Women who want rich men get what they deserve. As far as personal loneliness goes, in it I find the fuel for my politics, the heart for my writing. And the men who look past my aging face, who cannot see my fire and beauty — they get what they deserve, as well.
In response to Mary Sojourner’s story “Hag” [November 1996]: I am tired of reading about how unfair it is that men are attracted only to young, beautiful women. It’s absolutely true, of course; a woman’s desirability is determined by her looks. But that tells only one side of the story. A man’s attractiveness is unfairly determined by how much money he has. Both are superficial ways to judge somebody, but that’s life.
Since youth is beauty, and wealth generally comes with age, desirability slowly passes from women to men over our lifetimes. At age thirty-five to forty it probably reaches equilibrium, more or less, but after age forty, women cry, “No fair!”

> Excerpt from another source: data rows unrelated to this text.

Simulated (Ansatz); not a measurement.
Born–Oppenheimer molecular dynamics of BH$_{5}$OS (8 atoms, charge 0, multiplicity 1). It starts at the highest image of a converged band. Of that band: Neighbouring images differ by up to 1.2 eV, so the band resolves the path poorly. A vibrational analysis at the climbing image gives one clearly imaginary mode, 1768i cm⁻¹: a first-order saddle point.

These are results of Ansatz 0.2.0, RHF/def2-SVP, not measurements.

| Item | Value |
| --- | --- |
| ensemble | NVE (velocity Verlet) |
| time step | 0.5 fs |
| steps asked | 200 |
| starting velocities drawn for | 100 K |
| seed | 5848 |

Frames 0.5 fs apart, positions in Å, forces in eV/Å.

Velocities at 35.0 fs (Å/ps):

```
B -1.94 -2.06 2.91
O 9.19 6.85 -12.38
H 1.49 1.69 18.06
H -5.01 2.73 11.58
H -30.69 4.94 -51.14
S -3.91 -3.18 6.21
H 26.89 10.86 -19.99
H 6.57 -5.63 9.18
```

Sojourner is quick to point out what jerks men are for pursuing a woman based on looks alone, but would she marry a man who was destitute? Would she work to support him?
As I am in early haghood, I very much appreciated Mary Sojourner’s “Hag” [November 1996]. I have had experiences similar to her character’s. It’s always insulting when men are attracted to me from a distance, only to be disappointed on closer view. Generally, however, I am enjoying the relatively new freedom of not giving a damn. Sex appeal of that sort caused me more grief than it was worth.
I met Sojourner about five years ago at a convention of Great Old Broads for Wilderness. The rarefied mountain air at the convention site was frigid, and there was a dusting of snow on the ground, but Sojourner camped out anyway, rather than staying at the inn with the rest of us. She was a big, warm-hearted, beautiful woman with wild, dark hair and a captivating voice. She inspired us, reinforced our commitment to the preservation of the wilderness, and, most of all, showed us how formidable we Great Old Broads can be.